Ministers: Autobiography

(asked on 31st October 2017) - View Source

Question to the Cabinet Office:

To ask the Minister for the Cabinet Office, what records his Department holds on the use of the Radcliffe exclusion rule recommended by the Radcliffe Committee of Enquiry into Civil Service Security Procedure.


Answered by
Caroline Nokes Portrait
Caroline Nokes
This question was answered on 28th November 2017

The then Prime Minister (Mr Blair) announced to the House on 19 June 1997 (Col WA 246) the creation of the independent Security Vetting Appeals Panel, to hear appeals against the refusal or withdrawal of security clearance. The establishment of the Panel, chaired by a senior retired member of the judiciary, brought to an end the role of the Three Advisers who, since 1948, had been available to consider cases where security clearance was refused or withdrawn on the grounds of subversion. The last reference to the Three Advisers was made in 1967. In his statement to Parliament on 27 July 2010, the Prime Minister (Mr Cameron) set out HMG policy on security vetting underlining its critical importance in protecting UK interests and its application to those with access to sensitive Government assets and placed in the library a document setting out Government policy in this area (Government Security Controls)

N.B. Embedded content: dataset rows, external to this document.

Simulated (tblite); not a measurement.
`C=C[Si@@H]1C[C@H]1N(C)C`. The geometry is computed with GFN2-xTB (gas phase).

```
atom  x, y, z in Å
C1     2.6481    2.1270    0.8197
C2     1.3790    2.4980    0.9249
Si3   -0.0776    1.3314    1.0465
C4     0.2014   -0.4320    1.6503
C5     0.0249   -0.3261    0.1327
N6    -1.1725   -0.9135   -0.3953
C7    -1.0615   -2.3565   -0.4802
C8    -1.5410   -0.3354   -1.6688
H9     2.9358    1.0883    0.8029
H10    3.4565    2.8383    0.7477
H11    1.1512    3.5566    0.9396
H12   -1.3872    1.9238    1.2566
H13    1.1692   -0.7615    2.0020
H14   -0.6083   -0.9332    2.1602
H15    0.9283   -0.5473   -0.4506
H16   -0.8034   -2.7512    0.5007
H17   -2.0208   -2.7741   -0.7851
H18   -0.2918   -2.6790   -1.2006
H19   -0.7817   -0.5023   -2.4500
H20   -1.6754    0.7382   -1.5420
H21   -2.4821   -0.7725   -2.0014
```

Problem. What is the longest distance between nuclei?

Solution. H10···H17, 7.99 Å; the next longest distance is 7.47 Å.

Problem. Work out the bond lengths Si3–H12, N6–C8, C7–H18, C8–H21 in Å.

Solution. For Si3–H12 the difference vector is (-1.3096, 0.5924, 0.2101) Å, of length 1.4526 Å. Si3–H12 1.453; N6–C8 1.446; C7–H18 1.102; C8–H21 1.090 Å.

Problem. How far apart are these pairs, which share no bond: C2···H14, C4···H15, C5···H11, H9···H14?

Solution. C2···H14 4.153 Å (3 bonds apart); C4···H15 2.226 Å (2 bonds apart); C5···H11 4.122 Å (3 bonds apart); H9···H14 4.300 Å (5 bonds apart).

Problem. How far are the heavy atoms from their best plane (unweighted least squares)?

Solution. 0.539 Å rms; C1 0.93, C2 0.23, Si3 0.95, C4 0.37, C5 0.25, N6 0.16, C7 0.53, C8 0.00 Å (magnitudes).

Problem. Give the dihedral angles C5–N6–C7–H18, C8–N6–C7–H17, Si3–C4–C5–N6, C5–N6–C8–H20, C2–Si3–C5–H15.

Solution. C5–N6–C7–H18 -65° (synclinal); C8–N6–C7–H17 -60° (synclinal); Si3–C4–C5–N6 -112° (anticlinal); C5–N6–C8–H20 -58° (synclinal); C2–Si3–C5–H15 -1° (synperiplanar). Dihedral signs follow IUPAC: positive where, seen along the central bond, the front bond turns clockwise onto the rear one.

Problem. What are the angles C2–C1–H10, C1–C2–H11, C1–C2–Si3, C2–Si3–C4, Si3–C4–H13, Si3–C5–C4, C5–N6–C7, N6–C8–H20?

https://www.gov.uk/government/uploads/system/uploads/attachment_data/file/299547/HMG_Personnel_Security_Controls.pdf.

This includes the mechanisms available to individuals to appeal against adverse security vetting decisions. The Government continues to attach importance to security vetting as part of its work to protect the country and its citizens, but it recognises the rights of individuals to appeal against adverse decisions internally and, if they are aggrieved about the outcome, to appeal to the Panel.